KING CONAN (2021) #1/ Story by JASON AARON/ Art and Colors on Pages 11-14 by MAHMUD ASRAR/ Color Art by MATTHEW WILSON/ Letters by VC’S TRAVIS LANHAM/ Published by MARVEL COMICS
The first Conan story written by Robert E. Howard, The Phoenix on the Sword, was a reworked version of a story originally crafted for Howard’s earlier barbarian hero, Kull of Atlantis. While most readers think of high-action and monster-slaying when they think of Conan, The Phoenix on the Sword was more focused on political intrigue, depicting Conan in his later years, after he had already become a king by his own hand. It was not until later that Howard began writing the more familiar tales of Conan’s youth as a thief, a mercenary and a pirate.

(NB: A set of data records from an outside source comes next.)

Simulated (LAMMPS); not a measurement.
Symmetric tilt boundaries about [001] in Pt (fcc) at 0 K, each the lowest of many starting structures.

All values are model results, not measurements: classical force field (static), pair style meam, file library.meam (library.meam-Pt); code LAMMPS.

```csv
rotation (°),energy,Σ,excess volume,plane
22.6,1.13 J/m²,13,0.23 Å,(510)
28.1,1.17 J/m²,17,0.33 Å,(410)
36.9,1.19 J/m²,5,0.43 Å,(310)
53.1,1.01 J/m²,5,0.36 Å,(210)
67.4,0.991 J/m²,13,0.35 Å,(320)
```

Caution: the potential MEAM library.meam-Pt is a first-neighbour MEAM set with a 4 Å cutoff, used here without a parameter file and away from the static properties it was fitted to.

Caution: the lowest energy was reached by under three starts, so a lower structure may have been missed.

Howard never wrote a definitive ending for Conan’s adventures. He did speculate, however, that Conan would eventually grow restless as a king, and quest in the uncharted lands rumored to lie across the western sea. It is with that theory in mind that Jason Aaron spins this tale of King Conan, Conan’s Last Stand At The Edge of the World.
The action finds Conan shipwrecked, but far from helpless on an uncharted island with little hope of rescue. Suffice it to say the island holds dangers far greater than wild beasts and there is action in plenty for fans to enjoy. Yet there is a weariness and ennui to this tale, as Conan finds himself thinking on the adventures he has missed and the comforts he has left behind, wondering if it was all worth it in the end. In this, Aaron perfectly captures the restless spirit of Howard’s original stories.
The artwork is as excellent as the writing. Mahmud Asrar proved their worth as one of the great modern fantasy artists in earlier volumes of Conan the Barbarian and there are several print-worthy pages detailing Conan’s past in the middle of the book, which Asrar also colored. Most of the color art is provided by the equally talented Matthew Wilson, though I must confess a slight preference for Asrar’s solo efforts. Still, not a page of this book looks bad, and the lettering by Travis Lanham is also worthy of praise.
The only real flaw to King Conan #1 is that it is more likely to appeal to established Conan fans than newcomers. It is not inaccessible to new readers, thank Mitra, but the old guard will get far more out of this than anyone who just happens across this issue. That being said, this issue will prove a welcome treat for sword-and-sorcery fans everywhere.